Automating Data Processing with AWS Glue, S3, and Lambda

In this blog, we'll explore an end-to-end data processing automation workflow using AWS Glue, S3, and Lambda. We'll cover uploading objects to S3, triggering Lambda functions via S3 event notifications, running AWS Glue jobs, and storing transformed data back into S3 and a database.

Prerequisites

Before we begin, ensure you have the following:

AWS account with necessary permissions
AWS CLI configured
Basic knowledge of AWS services (S3, Lambda, Glue, IAM)

Step 1: Setting Up Your S3 Bucket

Create an S3 Bucket:
- Go to the S3 service in your AWS console.
- Click "Create bucket."
- Enter a unique bucket name and select the region.
- Leave other settings as default and create the bucket.
Upload a Sample File:
- Click on your newly created bucket.
- Click "Upload" and add a sample CSV file.

Step 2: Setting Up S3 Event Notifications

Configure S3 Event Notifications:
- Go to your S3 bucket and click on "Properties."
- Scroll down to "Event notifications" and click "Create event notification."
- Enter a name for the event.
- Select "All object create events."
- Choose "Lambda function" as the destination and select or create your Lambda function (we'll create this next).

Step 3: Creating Your Lambda Function

Create a Lambda Function:
- Go to the Lambda service in your AWS console.
- Click "Create function."
- Select "Author from scratch."
- Enter a function name and choose a runtime (e.g., Python 3.8).
- Click "Create function."
Add Environment Variables:
- Go to your Lambda function and click on "Configuration."
- Click "Environment variables" and add the following:
  - GLUE_JOB_NAME: The name of your Glue job.
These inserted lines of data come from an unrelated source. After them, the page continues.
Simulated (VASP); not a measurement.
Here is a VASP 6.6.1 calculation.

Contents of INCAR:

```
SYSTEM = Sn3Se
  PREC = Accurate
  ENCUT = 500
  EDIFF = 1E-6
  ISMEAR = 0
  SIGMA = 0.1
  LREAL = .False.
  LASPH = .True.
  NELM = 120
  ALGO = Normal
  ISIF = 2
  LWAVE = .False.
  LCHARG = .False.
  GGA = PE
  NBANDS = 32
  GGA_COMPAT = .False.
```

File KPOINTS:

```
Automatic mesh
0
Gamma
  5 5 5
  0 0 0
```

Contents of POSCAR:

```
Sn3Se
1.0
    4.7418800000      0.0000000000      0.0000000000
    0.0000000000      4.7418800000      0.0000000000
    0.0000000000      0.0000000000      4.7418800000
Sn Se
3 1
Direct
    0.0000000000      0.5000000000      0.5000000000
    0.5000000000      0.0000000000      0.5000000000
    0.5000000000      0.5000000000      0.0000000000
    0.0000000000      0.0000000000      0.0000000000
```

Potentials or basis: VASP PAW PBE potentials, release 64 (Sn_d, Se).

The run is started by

Write the Lambda Function Code:

 import json
 import boto3

 def lambda_handler(event, context):
     glue = boto3.client('glue')

     for record in event['Records']:
         s3_bucket = record['s3']['bucket']['name']
         s3_key = record['s3']['object']['key']

         # Extract the filename from the S3 key
         file_name = s3_key.split('/')[-1]

         # Set default env value
         env = 'qa'
         output_file_path ='s3://automation/'

         # Check conditions based on keywords in the input file path
         if 'QA' in s3_key:
             env = 'qa'
             output_file_path = 's3://automation/'
         elif 'STAGING' in s3_key:
             env = 'staging'
             output_file_path = ''
         elif 'PROD' in s3_key:
             env = 'prod'
             output_file_path = 's3://automation/'
         elif 'DEV' in s3_key:
             env = 'dev'
             output_file_path = 's3://automation/'
         # Add additional conditions for other environments if needed

         # Define job parameters based on the conditions
         job_parameters = {
             '--filename': file_name,
             '--env': env,
             '--output_file_path': output_file_path,
             '--input_file_path': f's3://{s3_bucket}/{s3_key}'
         }

         glue_job_name = 'My-Testing-Glue-Job'

         # Trigger the AWS Glue job with job parameters
         response = glue.start_job_run(
             JobName=glue_job_name,
             Arguments=job_parameters
         )

         print(f"Triggered Glue Job: {glue_job_name} with parameters: {job_parameters}")

         # You can add error handling and logging as needed.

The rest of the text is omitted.